OSAMA BIN LADEN'S STRENGTH as an orator has always been his ethos. He is an eloquent and seemingly honest speaker, proud of his role in the attacks of 9/11, a principled spokesman for radical Islam's war against the West. Though bin Laden may not have penned all his words personally, the force of his ideas always shines through. As Bruce Lawrence notes in Messages to the World, "these messages are not ghostwritten tracts of the kind supplied by professional speechwriters to many politicians in the West, whether American Presidents, European Prime Ministers, or their Middle-Eastern counterparts."
In bin Laden's last video--released on October 29, 2004, on the eve of America's presidential election--bin Laden mocked President Bush: "Free men do not forfeit their security, contrary to Bush's claim that we hate freedom. If so, then let him explain to us why we don't strike--for example--Sweden?" But even while skewering President Bush for his simplistic framing of the conflict, bin Laden has been hesitant to explain the roots of the struggle to a Western audience. (His rhetoric differs when the target audience is Western rather than Muslim.) The closest he has come was the October 2004 video, where bin Laden outlined his grievances at length and urged his audience to look for 9/11's "causes in order to prevent it from happening again."
This vagueness has led some commentators to conclude that bin Laden is fundamentally a political terrorist rather than a religious one. The sociologist Michael Mann wrote, "There is a simple reason why he attacked the United States: American imperialism. As long as America seeks to control the Middle East, he and people like him will be its enemy." Doug Bandow of the American Conservative Defense Alliance--after quoting bin Laden's quip about Sweden--declared that al-Qaeda's attacks are "in pursuit of specific geopolitical objectives. The evidence is overwhelming that they attack Americans because they believe Americans are at war with them."
A NUMBER OF COMMENTATORS have described bin Laden's latest video, released yesterday, as breaking new ground--and it does.

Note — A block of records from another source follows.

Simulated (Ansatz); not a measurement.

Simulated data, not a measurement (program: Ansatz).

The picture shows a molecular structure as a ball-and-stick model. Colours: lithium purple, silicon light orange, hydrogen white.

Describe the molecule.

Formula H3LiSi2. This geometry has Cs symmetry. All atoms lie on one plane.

One way the tape does not break new ground is through the breadth of topics covered. The video is somewhat of a tour de force. Bin Laden's complaints run the gamut from the invasion of Iraq to Hollywood, global warming, and interest-bearing loans. The authorities he cites to bolster his case include Noam Chomsky, Michael Scheuer, and a soldier he calls only "Joshua" (presumably from a mid-summer ABC News report). But broad lists of grievances and a complex narrative have always been signatures of bin Laden's rhetoric. This is not the first time he mentioned the Kyoto Protocol, nor is it the first time he cited leftist intellectuals.
One discernable shift in this speech is that bin Laden is far friendlier to the Jews than ever before. He declares that if the Nazi holocaust had occurred closer to Muslim countries, "most of the Jews would have been saved by taking refuge with us." Bin Laden also recalls how Jews found shelter in Muslim countries during the Spanish Inquisition.
A second discernible shift is that the speech is more anti-imperialist and anti-capitalist than past work. Bruce Lawrence writes in Messages to the World, "The word 'imperialism' does not occur once in any of the messages he has sent out. He defines the enemy differently. For him, jihad is aimed not at an imperium, but at 'global unbelief'." But this speech is more explicit. Bin Laden describes the media as "a tool of the colonialist empires," and refers to America as an empire twice, predicting its collapse. More to the point, he says that capitalism lies at the heart of the current struggle. In the West, bin Laden says, "those with real power and influence are those with the most capital." He continues:
And since the democratic system permits major corporations to back candidates, be they presidential or congressional, there shouldn't be any cause for astonishment . . . in the Democrats' failure to stop the war. . . . As you liberated yourselves before from the slavery of monks, kings, and feudalism, you should liberate yourselves from the deception, shackles and attrition of the capitalist system.